The best entertainment makes you feel like something you know can't happen is about to happen, or at least can't happen in the way it appears.
"Bastien Moreau" is all about The Blacklist coming to terms with Raymond Reddington's (James Spader) impending execution. With the messiness of last week's harried affair out of the way, the clock is ticking on Reddington's life. Harold (Harry Lennix) made his plea to the government's highest officials, including the White House. Dembe (Hisham Tawfiq) and Liz (Megan Boone) raced to trade intel on Moreau in exchange for Red's life. And the man himself was forced to consider the reality that, for once, his scheming wasn't going to help wiggle out of a precarious scenario.
The clock nearly ran out. Harold, Dembe, and Liz failed, insomuch that the White House didn't budge. Reddington accepted his fate. He was given his last meal and hooked to the chair for his lethal injection. Then the episode ended.
There's no way that Reddington dies. The cliffhanger promised something that won't come to pass. And yet this was one of the best episodes of the season.
Though the plot machinations leading to Reddington in the chair were compelling, it was really the intimate conversations between the man and those in his life that buoyed the episode. The show has dropped the ball a little on Liz's supposed rogue investigation into her fake father's identity but baked that fact into the proceedings here. Liz desperately wanted to ask Reddington about his identity swap, knowing the end could be near. But when it came down to it, all she really wanted to say was "I love you."
That emotional payoff, illustrating the complexities of this relationship, was far more satisfying than any major twist related to the identity could be. Both Boone and Spader were phenomenal in the scene, with the latter delivering a kind of gobsmacked reaction that truly only he could do — half-opened mouth and shocked. At that moment, Reddington grew comfortable with his fate.

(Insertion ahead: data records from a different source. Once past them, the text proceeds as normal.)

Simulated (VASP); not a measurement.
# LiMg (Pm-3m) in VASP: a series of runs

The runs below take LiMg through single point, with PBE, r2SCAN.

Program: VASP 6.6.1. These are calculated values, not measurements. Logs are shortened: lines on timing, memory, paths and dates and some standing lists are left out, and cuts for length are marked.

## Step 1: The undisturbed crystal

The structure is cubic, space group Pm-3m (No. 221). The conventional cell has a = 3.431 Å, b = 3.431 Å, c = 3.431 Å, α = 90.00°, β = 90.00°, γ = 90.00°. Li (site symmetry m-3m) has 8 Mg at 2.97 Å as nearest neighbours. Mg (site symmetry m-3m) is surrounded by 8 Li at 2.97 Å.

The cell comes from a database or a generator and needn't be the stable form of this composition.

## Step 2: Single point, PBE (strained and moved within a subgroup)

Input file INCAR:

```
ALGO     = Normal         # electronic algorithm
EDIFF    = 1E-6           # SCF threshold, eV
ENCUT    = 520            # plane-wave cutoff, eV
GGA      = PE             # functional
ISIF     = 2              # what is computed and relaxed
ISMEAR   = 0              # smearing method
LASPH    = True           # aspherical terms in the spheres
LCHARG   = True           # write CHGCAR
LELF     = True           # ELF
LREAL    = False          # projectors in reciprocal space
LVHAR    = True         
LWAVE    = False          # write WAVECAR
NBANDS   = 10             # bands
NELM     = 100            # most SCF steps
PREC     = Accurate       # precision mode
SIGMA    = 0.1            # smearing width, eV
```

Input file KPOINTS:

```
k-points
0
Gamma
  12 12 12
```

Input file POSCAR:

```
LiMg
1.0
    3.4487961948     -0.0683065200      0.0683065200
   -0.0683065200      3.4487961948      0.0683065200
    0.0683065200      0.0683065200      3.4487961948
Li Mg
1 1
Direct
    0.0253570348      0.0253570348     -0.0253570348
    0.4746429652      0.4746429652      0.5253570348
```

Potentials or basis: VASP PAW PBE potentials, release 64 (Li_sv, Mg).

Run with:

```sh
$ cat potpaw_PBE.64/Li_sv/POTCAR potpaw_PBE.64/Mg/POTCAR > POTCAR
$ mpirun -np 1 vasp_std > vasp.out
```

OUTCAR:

There was a less impactful but similarly constructed moment much earlier in the episode between Red and Harold, only this time it was Red offering up a concluding moment of grace. Red telling Harold that he was great at his job and a great friend was a legitimately moving moment, again sold masterfully by Spader.
The emotional turmoil caused by Red's theoretical execution forced characters to speak clearly, which is an exception in this universe. Sure, they didn't deliver hard truths about decades-old secrets or evil cabals, but these moments indicate that none of that stuff matters compared to relationships — to the characters or the show.
That's not to say that "the real Blacklist is the friends we made along the way," but... it kind of is. This is how all long-running TV shows operate. They ultimately become about the connections between the people above any plot details, to the point where the audience can go along with a death penalty cliffhanger because they want to see the people react to that moment.
Compare that to the episode's other big reveal, which is that the U.S. president is directly involved in the cabal conspiracy. Like, actively involved in it. It suddenly felt like an episode of 24 up in here. There's no payoff to that reveal that can be anywhere as compelling as some of the emotionally charged conversations in this episode. If only The Blacklist could find more of those conversations amid the cabal conspiracy once Reddington doesn't die, or comes back to life.
The Blacklist airs Fridays at 9/8c on NBC.